Climate Action 2.0

climate change action plan

It’s one thing to sign a pledge; it’s another altogether to actually follow through. In 2007, when President William G. Durden ’71 signed the American College & University Presidents’ Climate Commitment, the college already had been actively shrinking its carbon footprint.

But the pledge set into motion an even more ambitious strategy: the Climate Change Action Plan (CCAP). The college set out to conduct a greenhouse-gas-emissions inventory, integrate sustainability into the curriculum and transition to climate neutrality by 2020.

Dickinson is nearing the halfway mark of that pledge, and on Jan. 25, Neil Leary, director of the Center for Sustainability Education, and Ken Shultes ’89, associate vice president for campus operations, reported on the college’s progress: An inventory completed in 2008, several measures implemented and sustainability concepts woven into the fabric of the curriculum. Leary and Shultes then outlined next steps, including the newly formed Climate Action Task Force.

“We’ve put our reputation on the line,” Leary said. “Dickinson has made progress toward its goals, but meeting these goals requires further planning and renewed effort.”

Those efforts include the creation of four teams to review energy efficiency and conservation, transportation, renewable energy and new construction. The teams, led by faculty and staff and supported by student-research assistants, are charged with developing a 2.0 version of CCAP.

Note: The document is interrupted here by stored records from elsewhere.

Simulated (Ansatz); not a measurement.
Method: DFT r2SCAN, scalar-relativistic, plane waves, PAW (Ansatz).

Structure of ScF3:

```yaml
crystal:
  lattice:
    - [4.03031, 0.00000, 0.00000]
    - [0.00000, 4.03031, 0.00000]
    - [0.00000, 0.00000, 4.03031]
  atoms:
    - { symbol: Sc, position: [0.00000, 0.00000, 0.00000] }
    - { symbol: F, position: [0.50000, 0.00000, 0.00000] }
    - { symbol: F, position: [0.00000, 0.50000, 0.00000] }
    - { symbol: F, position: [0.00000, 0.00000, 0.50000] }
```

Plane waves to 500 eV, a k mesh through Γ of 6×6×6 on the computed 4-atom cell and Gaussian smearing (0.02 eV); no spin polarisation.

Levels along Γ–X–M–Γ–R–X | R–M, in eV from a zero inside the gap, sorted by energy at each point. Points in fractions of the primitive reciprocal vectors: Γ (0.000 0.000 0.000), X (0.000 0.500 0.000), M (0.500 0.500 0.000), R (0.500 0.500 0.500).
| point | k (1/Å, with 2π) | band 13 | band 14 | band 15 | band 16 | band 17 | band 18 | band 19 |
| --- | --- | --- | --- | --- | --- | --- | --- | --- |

A draft of that plan will be presented to the campus community in late April, and the task force anticipates implementation in September. Considerations range from simple reminders to turn off the lights to major building retrofits, programs encouraging employees to car pool or use public transit and generating much of our electricity on campus with solar energy.

“We need to think small and big, and recommendations need to include costs,” Shultes said. “Incrementalism really matters. We have 3,100 people on this campus, and a small change can make a big difference.”